Blockchain’s Potential to Decentralize Energy Grids
For over a century, the energy grid has been run by a monopoly. It remained a centralized, state-owned system co-located with significant sources of fuel. Due to the high barriers to entry and economies of scale, little competition exists.
With old equipment, outdated engineering, and the use of non-renewable fossil fuels, futurists believe that blockchain technology could fuel a disruptive peer to peer energy movement.
Breakthroughs in solar cell technology coupled with the blockchain allows households to generate, store, and sell electricity directly to the market than through a third party utility.
How to decentralize energy
A centralized energy grid is a multi-tiered system. Energy producers, the network, transmission operators, suppliers, and banks all work together to supply the user with electricity.
A decentralized energy grid, on the other hand, only involves energy producers, the network, and the user. This simplification is highly dependent on a combination of current and emerging technologies. These include renewable energy sources, an energy network, sensor technology, the blockchain, and the internet of things.
Using solar energy as an example, ‘pro-sumers’ (consumers that produce renewable energy) could install meters with sensors and smart technology. A smart meter would measure energy from the solar grid and send information concerning energy production, consumption and any excess energy to a mobile app.
Informed pro-sumers can sell this excess energy to the market via an online trading platform. Any transaction would be fully automated based on smart contracts, and the Ethereum network could record these sales. The power grid would deliver the purchased energy to the consumer to use.
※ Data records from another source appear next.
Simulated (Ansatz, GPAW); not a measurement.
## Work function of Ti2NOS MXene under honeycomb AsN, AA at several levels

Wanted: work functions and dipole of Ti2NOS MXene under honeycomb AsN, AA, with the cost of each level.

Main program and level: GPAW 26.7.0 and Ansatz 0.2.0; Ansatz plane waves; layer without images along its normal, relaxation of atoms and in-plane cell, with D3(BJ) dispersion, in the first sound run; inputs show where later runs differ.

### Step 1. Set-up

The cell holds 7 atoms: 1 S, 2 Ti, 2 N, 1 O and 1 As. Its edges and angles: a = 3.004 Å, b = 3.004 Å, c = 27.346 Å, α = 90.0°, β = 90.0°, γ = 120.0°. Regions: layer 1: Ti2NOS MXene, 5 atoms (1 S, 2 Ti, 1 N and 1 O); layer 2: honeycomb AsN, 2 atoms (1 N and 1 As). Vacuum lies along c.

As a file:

Using blockchain as a base, it’s possible for a decentralized energy grid to facilitate the production, distribution, and selling of renewable energy from small local homeowners.
Wien Energie and We Power
Wien Energie is Austria’s largest utility conglomerate. They currently partner with Canadian Based BTL Group, as part of a new blockchain trial focused on energy trading.
The trial finished in June 2017, becoming the first successful blockchain-based application on the energy market. While Wien Energy’s focus is on leveraging blockchain technology in the existing system, startups We Power are building a new infrastructure.
We Power, unlike Wien Energy, is a blockchain-based energy trading platform. Based in Europe, they connect green energy producers with global energy consumers. The platform aims to launch in March 2018. The organization allows energy producers to finance their renewable energy projects through tokens, which represents an upfront purchase of electricity.
We Power accelerates the development and use of renewable energy through selling and raising capital on a blockchain-based trading platform. In the short term, We Power plans to work with larger energy producers. The long-term vision, though, is to involve smaller players. In the future, they hope to bring homeowners on board to create a co-operative, flat electricity system.
Although a decentralized energy grid could disrupt monopolies running the utility network, the energy industry remains highly regulated. Loosening regulations will take time.
Blockchain and the internet of things are relatively new technologies that require further development. Given this, it may take several years for these technologies to achieve widespread adoption and use.